We arrived home Sunday night from a four-day family vacation in southern Utah. I thought I knew hot. If I ever did, I must have forgotten what it was like.
So when my son-in-law suggested that we pull his boat to Sand Hollow down in hell … I mean southern Utah … for a few days in August, I was all for it.
I have lived in some of the hottest places in the United States — Las Vegas, then Fort Irwin and Barstow in Southern California. Summer in all three of those places routinely topped 100 degrees Fahrenheit.
Heat didn’t bother me back then. I was half the weight and a quarter of the age I am now. I remember it being hot, but not particularly unbearable.
I didn’t keep track of the temperature as a kid. My friends and I only knew when it was “too hot” to walk across the street barefoot, or stand in direct sunlight without a hat.
Thanks to my age and curricular interests (girls, drugs, rock ‘n’ roll) awareness of the heat usually came on before it occurred to me to do something about it.
A good example of this was the time I stopped sweating while hunting snakes. At the time, I considered it a plus. No sweat meant I didn’t have to wear a hat anymore. But then I became nauseated and lightheaded, which I passed off as a minor hangover. Finally, I became disoriented. Again.
These were indicators of heat stroke. My friends clued in when I finally fell down. They agreed that the sun had gotten to me. I was still conscious enough to hear them argue about what emergency measures should be applied.

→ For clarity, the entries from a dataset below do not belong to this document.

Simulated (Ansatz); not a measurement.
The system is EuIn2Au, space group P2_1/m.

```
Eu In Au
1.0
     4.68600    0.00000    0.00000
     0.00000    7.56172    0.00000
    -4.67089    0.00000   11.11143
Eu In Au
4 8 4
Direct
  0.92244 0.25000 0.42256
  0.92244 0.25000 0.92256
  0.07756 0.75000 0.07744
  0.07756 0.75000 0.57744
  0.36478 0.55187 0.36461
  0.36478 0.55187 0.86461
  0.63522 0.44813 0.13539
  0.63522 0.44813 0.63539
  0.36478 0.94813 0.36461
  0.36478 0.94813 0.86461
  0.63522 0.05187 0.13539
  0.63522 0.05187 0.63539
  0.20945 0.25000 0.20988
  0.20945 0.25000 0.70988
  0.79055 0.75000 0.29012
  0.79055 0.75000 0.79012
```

“We could leave him. Does anyone know he’s with us?”
“No, we need to cool him down by pouring liquid on him.”
“All we got is beer, and we’re not wasting it on this.”
“I know! Let’s pee on him. It’s an emergency.”
Hearing this, I managed to drag myself into the shade of a car. That and the fact I was still armed put a stop to the emergency plan. They drove me back to town, pushed me into a pond at the park, and then waited to see if it worked.
It did. I had a headache for the better part of a week, a horrible sunburn and smelled like duck sewage, but I pulled through.
When my family arrived at Sand Hollow on Thursday, it was 110 degrees, according to the gauge in the car. Being a veteran desert rat, I dismissed it as a minor inconvenience. We were here to have fun, and no amount of heat was going to stop us.
After 20 minutes outside, I knew I was in trouble. See, heat is relative. Much of it depends on how old and resilient you are. If your skull starts to make squealing and hissing sounds, you know your brain is almost done.
I spent the next four days reveling in my new status as a shade rat. As long as I could see my grandkids having fun in the water and sun, a good time was had by all.